Cuda operations give black frames

Hello,
I’m trying to rotate frames from my real-time video input, at first I used the CPU version of cv::rotate() but because of quite a big impact on FPS, I wanted to try to use the GPU (CUDA) version of it.
But I have a problem, whatever function I use after it I get the whole black frame back if I skip that and only move the frame to GPU and back, everything is working.

	frame = cv::imread("sample.jpg");

	cv::Mat im_in;
	frame.copyTo(im_in);

	cv::cuda::GpuMat gpu_im;
	gpu_im.upload(im_in);

	cv::Size size = frame.size();
	cv::cuda::rotate(gpu_im, gpu_im, gpu_im.size(), 0); //if I comment that out it gives normal image

	gpu_im.download(frame);

It doesn’t look like the source and destination GpuMat in cv::cuda::rotate() can be the same.

Additionaly when you use an angle ~= 0 you will need to shift the resulting image as the rotation is around the origin.

e.g.

GpuMat srcDevice(500, 500, CV_8UC3, { 0,0,0 }), dstDevice;
Mat dstHost;
const Size outSize(250, 250);
const int roiW = 200, roiH = 100;
Rect roi(0, 0, roiW, roiH);
srcDevice(roi).setTo({ 255,255,255 });
srcDevice.download(dstHost);
imshow("Original Frame", dstHost);
waitKey(0);
rotate(srcDevice, dstDevice, outSize, 90, 0, roiW-1);
dstDevice.download(dstHost);
imshow("Rotated Shifted Frame", dstHost);
waitKey(0);

I tried with different GpuMats, as well as different rotations and offsets. I changed the angle to zero hoping that way it should give me the closest result to execution without that function.

I tried your code, and it gives some better results - now there’s a white box that rotates correctly. I changed dstHost to my camera frames but the effect is the same - white box.

Is it working for you now if you use your GpuMat instead of srcDevice? If not can you paste a snippet of your code.

My GpuMat? I only have normal Mat from VideoCapture, that I replaced dstHost in your code with.
If I understand correctly srcDevice.download(dstHost) should load my CPU frame to GPU one?

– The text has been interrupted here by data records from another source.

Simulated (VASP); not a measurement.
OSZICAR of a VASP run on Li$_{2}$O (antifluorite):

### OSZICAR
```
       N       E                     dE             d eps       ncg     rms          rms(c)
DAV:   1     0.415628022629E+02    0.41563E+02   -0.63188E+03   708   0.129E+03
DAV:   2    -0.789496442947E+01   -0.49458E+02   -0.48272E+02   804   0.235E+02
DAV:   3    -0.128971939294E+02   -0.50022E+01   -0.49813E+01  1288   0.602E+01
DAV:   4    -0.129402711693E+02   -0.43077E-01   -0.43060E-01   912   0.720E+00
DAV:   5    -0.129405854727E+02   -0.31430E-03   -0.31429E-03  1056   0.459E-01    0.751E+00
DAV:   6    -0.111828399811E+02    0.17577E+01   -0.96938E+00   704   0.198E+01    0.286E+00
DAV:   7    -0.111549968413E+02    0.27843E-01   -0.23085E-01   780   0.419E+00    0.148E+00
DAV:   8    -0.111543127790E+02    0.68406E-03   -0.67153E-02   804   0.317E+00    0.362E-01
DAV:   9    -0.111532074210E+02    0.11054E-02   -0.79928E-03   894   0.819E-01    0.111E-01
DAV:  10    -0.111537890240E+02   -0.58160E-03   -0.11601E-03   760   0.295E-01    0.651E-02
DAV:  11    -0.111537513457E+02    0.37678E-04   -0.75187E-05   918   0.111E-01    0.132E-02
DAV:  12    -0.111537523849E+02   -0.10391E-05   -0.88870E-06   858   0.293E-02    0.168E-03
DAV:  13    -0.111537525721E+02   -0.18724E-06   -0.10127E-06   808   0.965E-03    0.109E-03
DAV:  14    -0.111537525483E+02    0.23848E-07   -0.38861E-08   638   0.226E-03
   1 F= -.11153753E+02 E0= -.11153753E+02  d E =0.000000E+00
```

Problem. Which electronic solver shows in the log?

       // That gives me rotated white boxes

	GpuMat srcDevice(500, 500, CV_8UC3, { 0, 0, 0 }), dstDevice;
	Mat dstHost;
	const Size outSize(250, 250);
	const int roiW = 200, roiH = 100;
	Rect roi(0, 0, roiW, roiH);
	srcDevice(roi).setTo({ 255, 255, 255 });
	srcDevice.download(dstHost);
	imshow("Original Frame", dstHost);
	waitKey(1);
	rotate(srcDevice, dstDevice, outSize, 90, 0, roiW - 1);
	dstDevice.download(dstHost);
	imshow("Rotated Shifted Frame", dstHost);
	waitKey(1);
    // That gives me rotated white boxes
    
	VideoCapture capture;
	Mat frame;
	if(capture.isOpened())
	{
		capture >> frame;
	}
	else
	{
		return;
	}

	GpuMat srcDevice(500, 500, CV_8UC3, { 0, 0, 0 }), dstDevice;

	const Size outSize(250, 250);
	const int roiW = 200, roiH = 100;
	Rect roi(0, 0, roiW, roiH);
	srcDevice(roi).setTo({ 255, 255, 255 });
	srcDevice.download(frame);
	imshow("Original Frame", frame);
	waitKey(1);
	rotate(srcDevice, dstDevice, outSize, 90, 0, roiW - 1);
	dstDevice.download(frame);
	imshow("Rotated Shifted Frame", frame);
	waitKey(1);

    // That gives me nothing - black frames
    
	VideoCapture capture;
	Mat frame;
	if(capture.isOpened())
	{
		capture >> frame;
	}
	else
	{
		return;
	}

	GpuMat srcDevice(500, 500, CV_8UC3, { 0, 0, 0 }), dstDevice;

	 const Size outSize(250, 250);
	 const int roiW = 200, roiH = 100;
	//	Rect roi(0, 0, roiW, roiH);
	//	srcDevice(roi).setTo({ 255, 255, 255 });
	srcDevice.download(frame);
	imshow("Original Frame", frame);
	waitKey(1);
	rotate(srcDevice, dstDevice, outSize, 90, 0, roiW - 1);
	dstDevice.download(frame);
	imshow("Rotated Shifted Frame", frame);
	waitKey(1);

Let me clarify a couple of things to make sure we are on the same page. In order to perform any actions on a GpuMat in OpenCV you must either

  1. create a new GpuMat there, e.g.
    GpuMat srcDevice(500, 500, CV_8UC3, { 0,0,0 })
  2. or upload a host Mat by performing either
    GpuMat srcDevice(srcHost);
    or
    GpuMat srcDevice; srcDevice.upload(srcHost);

Then when you want to display/save or perform some actions on the host you need to download the frame back to the host
Mat srcHost; srcDevice.download(srcHost)

The reason I mention this in such detail even though your questions imply that you understand this concept already is that I can see you next question being along the lines of “Why is cv::cuda::rotate is slower than cv::rotate?”. This is possible but even if true unlikely to be the reason for your poor performance as I will try to explain below.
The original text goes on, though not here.